Last week, Ajit Pai, a Republican nominee serving on the Federal Communications Commission, wrote an op-ed for the Wall Street Journal in which he alleged that the FCC was planning to "send researchers to grill reporters, editors and station owners about how they decide which stories to run" in newsrooms all over the nation.
Predictably, the claim has been picked-up by all sorts of folks on the Right who are now warning that it is part of an attempt by the Obama administration to shut down conservative media outlets; most recently Glenn Beck, who spent a large portion of his radio broadcast today freaking out about it, at one point declaring that he would renounce his citizenship if this is what America is becoming:
As luck would have it, FCC chairman Tom Wheeler recently sent a letter to the chairman of the House Energy & Commerce Committee explaining that the right-wing fear-mongering over this study is totally overblown and inaccurate, as the FCC "has no intention of regulating political or other speech of journalists or broadcasters."
As Wheeler explained, the FCC has a legal obligation to identify "market entry barriers for entrepreneurs and other small businesses in the provision and ownership of telecommunications services and information services" and make a report to Congress. The study in question aims to identify the "access/barriers to [Critical Information Needs] in diverse American communities" within "FCC regulated markets."

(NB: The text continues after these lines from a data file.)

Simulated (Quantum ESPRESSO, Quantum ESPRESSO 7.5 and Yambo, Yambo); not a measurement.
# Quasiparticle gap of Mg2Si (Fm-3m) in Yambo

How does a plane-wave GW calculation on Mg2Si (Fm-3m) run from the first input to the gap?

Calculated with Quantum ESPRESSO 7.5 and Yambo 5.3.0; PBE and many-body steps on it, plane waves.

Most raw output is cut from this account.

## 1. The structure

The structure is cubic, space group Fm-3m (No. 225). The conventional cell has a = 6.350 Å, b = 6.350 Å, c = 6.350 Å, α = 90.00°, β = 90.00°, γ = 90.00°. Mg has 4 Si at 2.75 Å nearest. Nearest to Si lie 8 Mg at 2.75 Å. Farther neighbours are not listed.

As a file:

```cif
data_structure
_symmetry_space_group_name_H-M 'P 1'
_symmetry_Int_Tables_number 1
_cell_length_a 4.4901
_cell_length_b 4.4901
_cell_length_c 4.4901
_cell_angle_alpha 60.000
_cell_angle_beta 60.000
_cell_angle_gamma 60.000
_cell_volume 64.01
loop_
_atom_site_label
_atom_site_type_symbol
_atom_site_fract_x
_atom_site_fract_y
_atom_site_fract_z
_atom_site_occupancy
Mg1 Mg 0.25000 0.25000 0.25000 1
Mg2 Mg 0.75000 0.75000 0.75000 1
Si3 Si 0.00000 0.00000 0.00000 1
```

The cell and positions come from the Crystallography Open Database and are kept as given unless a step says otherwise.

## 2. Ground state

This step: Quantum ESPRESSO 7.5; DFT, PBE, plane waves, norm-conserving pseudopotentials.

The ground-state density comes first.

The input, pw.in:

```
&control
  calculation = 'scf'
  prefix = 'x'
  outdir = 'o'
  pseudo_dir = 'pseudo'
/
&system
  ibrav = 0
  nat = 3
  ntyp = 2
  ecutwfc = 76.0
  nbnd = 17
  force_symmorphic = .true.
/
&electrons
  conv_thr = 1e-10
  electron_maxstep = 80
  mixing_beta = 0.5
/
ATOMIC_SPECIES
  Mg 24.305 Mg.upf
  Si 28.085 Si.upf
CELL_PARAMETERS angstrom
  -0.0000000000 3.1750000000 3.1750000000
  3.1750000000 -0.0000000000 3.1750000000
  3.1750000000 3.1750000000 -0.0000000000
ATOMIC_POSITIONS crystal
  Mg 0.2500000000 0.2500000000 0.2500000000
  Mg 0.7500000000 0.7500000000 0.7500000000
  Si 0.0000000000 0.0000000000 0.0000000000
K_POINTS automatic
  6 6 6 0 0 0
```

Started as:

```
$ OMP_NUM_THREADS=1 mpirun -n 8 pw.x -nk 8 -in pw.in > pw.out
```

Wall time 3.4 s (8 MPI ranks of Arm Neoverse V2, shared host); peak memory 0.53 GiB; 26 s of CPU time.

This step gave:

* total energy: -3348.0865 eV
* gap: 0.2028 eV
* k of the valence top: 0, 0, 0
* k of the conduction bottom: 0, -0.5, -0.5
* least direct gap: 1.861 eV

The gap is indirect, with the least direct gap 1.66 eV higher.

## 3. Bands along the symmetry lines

Beneath all the jargon, as far as we can determine the study will allow the FCC to monitor "television, newspaper, radio, and Internet" reports in communities of varying sizes at various periods in order to determine if there are barriers in place in the given media market that are preventing entry by entrepreneurs and small businesses. As part of this study, researchers working on it will interview "corporate management, local management, and lower level employees" at various media outlets in order to "ascertain the process by which stories are selected, station priorities (for content, production quality, and populations served), perceived station bias, perceived percent of news dedicated to each of the eight CINs, and perceived responsiveness to under-served populations."
The FCC is not going to be stationing agents in local news stations all over the country in order to monitor their reporting, as the Right has been frantically proclaiming. As Wheeler explained in his letter, the study is designed merely as "a tool intended to help the Commission consider effective, pro-competitive policies that would encourage new entrants" and is currently being modified so as "not [to] go beyond our responsibilities."
Will this clarification from the FCC stop the Right from continuing to make feverishly overblown and politically charged claims about the study? If history is any indication, most certainly not.